Temple has no one on the floor who looks like Jarreau, no one who can quite do what he can do. In truth, the University of Houston doesn’t have anyone else like him either.
This sophomore transfer seems to be taking off, after enduring a string of devastating real-life tragedies — and he gives Houston a real chance to reach even greater heights. UH is now 21-1 after a 73-66 brushback of the only team that’s managed to beat them this season.
And, believe it or not, in some ways these Cougars only seem to be getting started.
The only college basketball team in the land with 21 wins on February 1, an American Athletic Conference school that’s already ranked No. 13 in America, is somehow still a growth stock. Really.
DeJon Jarreau helps give this University of Houston team that can’t stop winning the chance for so much more. On a night when coach Kelvin Sampson rips off his red tie and flings it in a bit of second half intensity, a night when billionaire believer Tilman Fertitta whispers sweet (winning) somethings into UH president Renu Khator‘s ear in a one giddy moment, a night that Corey Davis Jr. and Galen Robinson Jr. continue to stake their legitimate claim as the best defensive backcourt in the nation, it’s Jarreau who goes higher.
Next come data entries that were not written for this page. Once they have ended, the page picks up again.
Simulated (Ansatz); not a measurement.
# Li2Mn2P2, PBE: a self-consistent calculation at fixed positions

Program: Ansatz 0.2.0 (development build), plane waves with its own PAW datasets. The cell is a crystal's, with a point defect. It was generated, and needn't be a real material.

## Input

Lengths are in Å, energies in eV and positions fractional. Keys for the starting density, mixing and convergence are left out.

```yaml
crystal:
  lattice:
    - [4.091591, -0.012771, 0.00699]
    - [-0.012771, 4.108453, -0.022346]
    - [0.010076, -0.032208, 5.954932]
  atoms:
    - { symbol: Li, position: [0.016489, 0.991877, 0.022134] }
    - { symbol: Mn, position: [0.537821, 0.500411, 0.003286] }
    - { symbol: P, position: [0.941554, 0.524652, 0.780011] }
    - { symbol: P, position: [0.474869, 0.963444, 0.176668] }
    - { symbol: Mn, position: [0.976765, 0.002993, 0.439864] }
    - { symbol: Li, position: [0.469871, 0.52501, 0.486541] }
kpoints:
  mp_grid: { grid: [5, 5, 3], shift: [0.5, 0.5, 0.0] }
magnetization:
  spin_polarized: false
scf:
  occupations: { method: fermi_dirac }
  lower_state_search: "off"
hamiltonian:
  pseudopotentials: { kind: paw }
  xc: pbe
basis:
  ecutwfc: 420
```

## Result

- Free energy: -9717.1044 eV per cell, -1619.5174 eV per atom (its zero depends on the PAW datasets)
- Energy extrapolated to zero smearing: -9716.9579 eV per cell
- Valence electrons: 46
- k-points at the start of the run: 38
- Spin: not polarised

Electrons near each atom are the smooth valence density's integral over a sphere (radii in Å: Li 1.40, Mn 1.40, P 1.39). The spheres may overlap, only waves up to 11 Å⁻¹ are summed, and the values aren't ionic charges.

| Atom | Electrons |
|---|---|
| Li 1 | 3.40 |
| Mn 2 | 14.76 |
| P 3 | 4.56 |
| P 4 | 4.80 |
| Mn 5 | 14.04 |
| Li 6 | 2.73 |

Jumping Jack Jarreau — time to hit the gas.
“He’s just scratching the surface,” Sampson says of the 6-foot-5, just-turned-21 array of never-ending limbs.
That gives this UH team plenty of reason to believe it can be better in March than it is already right now. When Jarreau first arrived on Houston’s campus, sitting out last season under transfer rules, he made an immediate impression.
“Coach Sampson called him a firecracker when he first came in,” Davis says, grinning. “He was just all over the place.”
On this Thursday night against Temple, Jarreau is all over the boxscore, putting up 14 points and 12 rebounds, driving into the lane to give the Cougars a different dimension, recovering to swat away a shot after initially getting beat on defense.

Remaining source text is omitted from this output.